David Wotherspoon. Images: SNS and Shutterstock.
David Wotherspoon. Images: SNS and Shutterstock.

David Wotherspoon, Stevie May and Michael O’Halloran share the accolade of being the only three St Johnstone players to have won a hat-trick of cups with the Perth club.

Wotherspoon, though, is on his own in having been a starter in the final victories over Dundee United, Livingston and Hibs.

It was his corner which set-up Steven Anderson’s back post header in 2014 and his skill and cross that did the same for Shaun Rooney to secure the last of the three trophies.

Wotherspoon will already be regarded by some as the greatest ever Saint.

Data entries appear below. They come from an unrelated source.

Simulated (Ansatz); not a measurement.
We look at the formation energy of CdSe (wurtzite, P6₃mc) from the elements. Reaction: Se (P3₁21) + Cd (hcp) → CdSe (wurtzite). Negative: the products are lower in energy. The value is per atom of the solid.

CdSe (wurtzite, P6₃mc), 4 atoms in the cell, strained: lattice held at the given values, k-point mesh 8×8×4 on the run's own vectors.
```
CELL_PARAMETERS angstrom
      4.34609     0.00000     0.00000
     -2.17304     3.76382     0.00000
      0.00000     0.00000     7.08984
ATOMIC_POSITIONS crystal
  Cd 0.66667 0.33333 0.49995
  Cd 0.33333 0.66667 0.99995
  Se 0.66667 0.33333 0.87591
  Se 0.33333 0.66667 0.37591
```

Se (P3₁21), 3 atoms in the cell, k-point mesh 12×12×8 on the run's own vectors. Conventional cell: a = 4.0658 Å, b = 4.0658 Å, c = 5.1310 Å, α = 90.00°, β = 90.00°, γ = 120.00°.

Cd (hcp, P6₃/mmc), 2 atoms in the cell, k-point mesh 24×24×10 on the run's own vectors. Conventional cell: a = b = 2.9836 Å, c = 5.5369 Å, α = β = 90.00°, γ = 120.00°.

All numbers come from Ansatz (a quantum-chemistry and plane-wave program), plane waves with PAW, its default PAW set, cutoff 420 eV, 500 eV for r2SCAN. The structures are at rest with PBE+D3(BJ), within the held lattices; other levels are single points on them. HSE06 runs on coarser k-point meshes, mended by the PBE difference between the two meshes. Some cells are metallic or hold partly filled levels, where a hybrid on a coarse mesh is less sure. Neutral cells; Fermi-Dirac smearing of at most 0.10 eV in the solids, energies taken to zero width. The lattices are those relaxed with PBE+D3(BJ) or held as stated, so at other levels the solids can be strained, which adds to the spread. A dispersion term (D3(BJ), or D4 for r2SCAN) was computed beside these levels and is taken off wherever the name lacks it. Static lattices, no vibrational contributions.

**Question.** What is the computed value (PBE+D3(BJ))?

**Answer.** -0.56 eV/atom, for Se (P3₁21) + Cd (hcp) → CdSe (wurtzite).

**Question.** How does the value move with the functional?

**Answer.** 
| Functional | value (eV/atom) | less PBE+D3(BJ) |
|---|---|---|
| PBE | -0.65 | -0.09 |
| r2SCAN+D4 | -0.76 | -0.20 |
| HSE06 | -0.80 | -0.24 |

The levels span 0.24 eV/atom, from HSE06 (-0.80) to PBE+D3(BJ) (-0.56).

After 10 months injured, the 32-year-old returned to Callum Davidson’s first team squad in the midweek loss to Kilmarnock.

Courier Sport asks four big questions ahead of a much-anticipated comeback.

How big a loss has Wotherspoon been to St Johnstone?

It’s impossible to quantify whether the departures of Ali McCann and Jason Kerr or the season-ending injury for Wotherspoon had the greatest impact on Saints collapsing from lifting two cups and finishing fourth in the league to losing 10 games in a row and only just clinging on to their Premiership status.

Put to the vote, it would be no easy choice.

What is beyond dispute is that Saints’ inability to hold onto the ball in the final third, get their attackers into play in and around the box and come up individual excellence to beat a man were fundamental to their near catastrophic demise.

No player was more important creatively to the double-winning season than Wotherspoon.

His form was as much miss than hit in the first few months of 2021/22 but he looked close to his best at Hampden before the campaign-ending knee injury against Celtic was sustained.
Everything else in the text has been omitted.